This effect works in X-Plane. Try moving the view point up and down in a plane with a full 3-d cockpit, like the Cessna 172. As you move your head up and down, your ability to see the runway out the window will change.
2-D Panels
Things get weirder when we have a 2-d panel. A 2-d panel is sort of a flat image of what a 3-d cockpit might look like. We need some kind of correlation between the 2-d world and 3-d world...that is, where does the horizon appear through this 2-d panel. That location is the "vanishing point" in Plane-Maker.
Here's where things get strange: what do we do when we scroll the panel? Do we move our head or tilt our head? The answer is: neither. Scrolling the 2-d panel simply scrolls the "window" within the 3-d world that we look through. This has the effect of moving the horizon (by the exact number of pixels the panel scrolled) without rotating your view point.
This isn't necessarily the best way to scroll the panel, but it looks pretty good, and anything we do with 2-d panels is going to be an approximation.
And Now The Bug
Of course, there must be a bug in here somewhere...these blog posts are usually the result of an investigation into an edge-case in the sim. In X-Plane 930b6, we pick a vanishing point based on the 2-d panel when we are in 3-d cockpit mode.
Why would we do such a silly thing? Originally it was to keep the horizon from jumping when there is no 3-d cockpit object. This behavior is okay in that case, but here's how we get burned: if the 2-d cockpit has to scroll, the vanishing point might be off the top of the screen. Authors who have made very large 2-d panels and separate 3-d cockpits see this as the 3-d viewpoint being stuck straight down. What's happening is the vanishing point (and thus the center for the mouse) are off the top of the screen.
For beta 7 I am fixing this:
- If there is a 3-d cockpit object, the vanishing point will be the center of the screen, which is almost certainly the right thing to do for a real fully 3-d view.

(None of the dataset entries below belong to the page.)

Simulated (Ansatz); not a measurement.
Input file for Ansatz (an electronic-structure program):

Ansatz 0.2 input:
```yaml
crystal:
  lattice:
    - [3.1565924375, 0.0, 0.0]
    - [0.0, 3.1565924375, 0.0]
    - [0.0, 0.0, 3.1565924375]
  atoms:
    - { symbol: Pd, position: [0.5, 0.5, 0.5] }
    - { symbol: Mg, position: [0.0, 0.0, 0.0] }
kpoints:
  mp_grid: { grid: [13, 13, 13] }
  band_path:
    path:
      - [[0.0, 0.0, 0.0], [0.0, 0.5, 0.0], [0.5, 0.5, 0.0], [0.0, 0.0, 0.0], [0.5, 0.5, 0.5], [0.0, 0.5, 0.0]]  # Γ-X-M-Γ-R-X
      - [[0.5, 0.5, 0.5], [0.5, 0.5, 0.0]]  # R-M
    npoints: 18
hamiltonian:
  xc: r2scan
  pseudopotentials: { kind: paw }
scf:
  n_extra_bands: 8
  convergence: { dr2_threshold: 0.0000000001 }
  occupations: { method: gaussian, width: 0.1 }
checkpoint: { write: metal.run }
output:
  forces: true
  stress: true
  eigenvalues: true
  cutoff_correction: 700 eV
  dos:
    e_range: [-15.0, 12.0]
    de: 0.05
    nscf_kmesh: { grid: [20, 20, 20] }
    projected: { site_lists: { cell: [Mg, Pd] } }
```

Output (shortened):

- If there is no 3-d cockpit object (but instead X-Plane's default of the 2-d panel floating in space) the vanishing point will match the 2-d view, but taking the default scroll position into account. This should keep the horizon at a reasonably sane point.
13 comments:
I am confused (not a surprise)
So if you use a cockpit obj say for a pilot figure and check the show cockpit object box, will the horizon be messed up now with a 2D panel?
AWC - I _think_ that "w" view will always use the horizon setting based on Plane-Maker...in other words, we go by the view type, not whether the object is shown.
(The same thing applies for side views that might show the 3-d cockpit object.)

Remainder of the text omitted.